Economic outlook Four in ten non-retired investors said they are “extremely” or “very
worried” about a potential repeat of the global financial crisis and recession in their
retirement years. This outweighs concerns about having a lower standard of
living (28 per cent), running out of money (26 per cent) or having to work in
retirement (25 per cent). “Over the summer, investors watched rising mortgage rates, a volatile stock
market and stubborn unemployment figures – all of which understandably impact
optimism. What is so striking to me is the fact that five years after the
market collapse, non-retired investors harbor significant concerns about a
repeat financial crisis. The past continues to color their view of retirement,
and whether the stock market is a place where they can invest and grow
savings,” said Ready. A majority (69 per cent) of investors said this year’s stock market
increases do not make them any “less fearful about sustained losses” if the
market were to fall similar to the 2008-2009 downturn. Meanwhile, 59 per cent
of retired and 51 per cent of non-retired investors said they haven’t seen a
“noticeable increase” in their retirement account values as a result of such increases;
only 14 per cent feel “a lot” or “somewhat” more confident. When asked to state what would encourage them to invest in the
stock market, 60 per cent of respondents cited lower unemployment and a
stronger economy. Having a “greater personal understanding of the stock market”

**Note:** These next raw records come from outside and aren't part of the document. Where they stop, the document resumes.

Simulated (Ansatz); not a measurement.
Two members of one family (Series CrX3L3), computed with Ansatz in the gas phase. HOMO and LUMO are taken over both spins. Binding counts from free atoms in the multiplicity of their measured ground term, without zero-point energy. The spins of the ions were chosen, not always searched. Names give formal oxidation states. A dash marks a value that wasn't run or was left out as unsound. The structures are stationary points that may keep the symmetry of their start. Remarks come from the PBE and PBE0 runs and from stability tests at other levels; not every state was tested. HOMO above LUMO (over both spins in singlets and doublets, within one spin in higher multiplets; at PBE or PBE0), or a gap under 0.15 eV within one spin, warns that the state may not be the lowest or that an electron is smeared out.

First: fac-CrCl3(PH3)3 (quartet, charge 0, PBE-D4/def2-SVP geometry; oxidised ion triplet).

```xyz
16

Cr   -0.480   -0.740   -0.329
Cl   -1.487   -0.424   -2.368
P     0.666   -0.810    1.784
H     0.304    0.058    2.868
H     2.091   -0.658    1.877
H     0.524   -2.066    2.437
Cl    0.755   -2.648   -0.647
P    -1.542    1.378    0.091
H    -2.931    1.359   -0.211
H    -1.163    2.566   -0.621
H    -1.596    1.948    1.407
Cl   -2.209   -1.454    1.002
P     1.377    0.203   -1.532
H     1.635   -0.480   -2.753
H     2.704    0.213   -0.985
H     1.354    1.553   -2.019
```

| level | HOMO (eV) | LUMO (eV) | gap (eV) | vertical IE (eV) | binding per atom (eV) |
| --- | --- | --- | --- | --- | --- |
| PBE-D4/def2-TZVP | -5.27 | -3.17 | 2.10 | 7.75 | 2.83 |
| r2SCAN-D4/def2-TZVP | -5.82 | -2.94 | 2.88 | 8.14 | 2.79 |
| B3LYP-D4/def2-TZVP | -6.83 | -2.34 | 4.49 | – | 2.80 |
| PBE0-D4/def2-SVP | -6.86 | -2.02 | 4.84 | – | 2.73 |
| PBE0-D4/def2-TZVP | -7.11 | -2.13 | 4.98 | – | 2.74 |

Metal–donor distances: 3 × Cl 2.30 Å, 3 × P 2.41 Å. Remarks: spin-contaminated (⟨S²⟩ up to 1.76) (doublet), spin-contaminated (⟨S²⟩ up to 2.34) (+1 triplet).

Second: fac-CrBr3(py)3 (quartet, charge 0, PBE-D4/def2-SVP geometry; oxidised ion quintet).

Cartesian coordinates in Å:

was mentioned by 41 per cent. Survey The findings are part of the Wells Fargo-Gallup Investor and Retirement
Optimism Index, conducted August 14-21. For this study, the American investor is defined as any person who is head
of a household or a spouse in any household with total savings and investments
of $10,000 or more. Of total respondents, 58 per cent had reported annual income
of less than $90,000 and 42 per cent of $90,000 or more.